No matter which industry your company is in, having office printer and copier equipment is essential. With this being said, you're likely looking for the best device for a price that makes sense—a process that has begged this question. 

How Leasing Differs from Buying Office Printers and Copiers 

Instead of buying office equipment outright, many businesses choose to lease their office printers and copiers. Much like you might prefer to lease a mobile device, your company would sign a lease contract for the use of equipment. Printer or copier lease contracts can span anywhere from one to five years. These contracts typically require you pay a set monthly cost for the duration of the lease. When the contract expires, you have the option to upgrade to a newer model, purchase your leased equipment (usually a fair-market value or $1 buyout, depending on the terms of the lease), or return your equipment.  

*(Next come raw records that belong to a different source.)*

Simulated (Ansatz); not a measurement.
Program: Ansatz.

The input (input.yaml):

The Cost Advantages of Leasing Office Printers and Copiers  

Tax Advantages of Leasing a Printer or Copier 

The tax advantages of leasing your equipment can provide an enormous financial incentive over purchasing office equipment. If your company were to buy office equipment outright, you can typically only deduct the depreciation of the device—averaging 40% of the model's price the first year and then 25% of that price annually going forward. A device lease, however, can be completely deducted as a pre-tax business operating expense—an arrangement that your CFO will likely appreciate.  

Low or No Upfront Costs 

Buying a printer or copier is an immediate upfront expense. Leasing such devices, however, costs little to nothing upfront. If your company is growing, you may prefer to lease office equipment as a means of spreading out the cost of doing business. Instead of the immediate outspend of cash that may not be in your budget for machine purchases, leases allow you to be equipped with printers and copiers you need for a flat monthly rate.  

Predictability of Cost 

A lease can provide predictable monthly rates that your company can budget for. Having a consistent equipment budget makes bookkeepers happy. Because the lease is a set contract, there are typically few surprises for many years. 

The Flexibility of Printer and Copier Upgrades 

Like people and their mobile devices, many companies enjoy the flexibility of upgrading their equipment. Leasing rather than buying makes upgrading easier for these companies at the end of their contract. Beyond updated time-saving functions, machines with increased security features can become cost-saving measures for your company in the form of decreased insurance rates and client confidence. Overall, better equipment will typically save your organization time and money. 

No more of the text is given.